The Autobiography of Benjamin Franklin
Analysis: Narrator Point of View
Who is the narrator, can she or he read minds, and, more importantly, can we trust her or him?
First Person (Central)
This is a traditional autobiography, so the author, narrator, and main character are all the same person. Seems obvious, right? Let us explain why it's complicated. See, there's Franklin as author, but he's also the narrator and the main "character" of the story he's writing, which he tells us is true. This raises interesting questions about honesty and integrity in the text. Should we treat it all as true, just because this is what Franklin tells us? Or should we be skeptical?
We also have to think about what Franklin's doing as the author versus how he's describing what happened to him as a character. When Franklin tells us how a real-life, historic event happened, we're taking his word that how he describes it is how it went down, and sometimes we forget whether we're listening to him as author or as narrator/character.
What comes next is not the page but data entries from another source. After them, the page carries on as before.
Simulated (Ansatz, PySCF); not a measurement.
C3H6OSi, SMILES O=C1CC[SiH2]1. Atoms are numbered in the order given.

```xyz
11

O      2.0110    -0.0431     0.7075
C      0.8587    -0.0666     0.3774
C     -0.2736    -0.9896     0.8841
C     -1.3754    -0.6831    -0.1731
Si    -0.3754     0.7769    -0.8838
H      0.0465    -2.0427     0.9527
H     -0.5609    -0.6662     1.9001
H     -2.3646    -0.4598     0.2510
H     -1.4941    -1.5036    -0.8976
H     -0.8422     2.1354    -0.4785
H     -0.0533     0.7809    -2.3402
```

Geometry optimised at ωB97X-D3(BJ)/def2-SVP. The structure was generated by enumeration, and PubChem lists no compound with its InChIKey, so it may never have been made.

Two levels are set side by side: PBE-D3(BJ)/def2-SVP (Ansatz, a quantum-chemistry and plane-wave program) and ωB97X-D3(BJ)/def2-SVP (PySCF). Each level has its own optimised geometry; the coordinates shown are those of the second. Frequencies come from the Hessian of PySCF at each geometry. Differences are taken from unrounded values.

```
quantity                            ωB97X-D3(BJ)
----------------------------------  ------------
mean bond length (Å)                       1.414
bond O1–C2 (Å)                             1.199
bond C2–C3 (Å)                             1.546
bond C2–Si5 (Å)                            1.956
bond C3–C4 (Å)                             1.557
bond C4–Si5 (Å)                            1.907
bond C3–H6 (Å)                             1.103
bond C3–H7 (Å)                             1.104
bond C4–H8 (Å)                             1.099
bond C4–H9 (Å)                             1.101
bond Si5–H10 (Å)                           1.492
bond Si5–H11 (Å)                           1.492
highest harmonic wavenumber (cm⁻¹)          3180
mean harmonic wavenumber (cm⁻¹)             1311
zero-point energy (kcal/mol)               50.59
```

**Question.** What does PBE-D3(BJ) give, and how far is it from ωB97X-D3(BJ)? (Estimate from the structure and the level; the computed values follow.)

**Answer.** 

Franklin's also editing the events that happened in his life, and he presents them in a specific way. (For example, he talks a lot about working on being virtuous, but he doesn't talk about how he had one son out of wedlock, and adultery's just not that virtuous.) While this would ordinarily be complicated enough, we could also think about the idea that Franklin considers his life itself as a kind of book. Well, if life's a book, that makes us wonder who the author of that book is – maybe it's God. What does it mean, then, if Franklin's also writing himself as a book?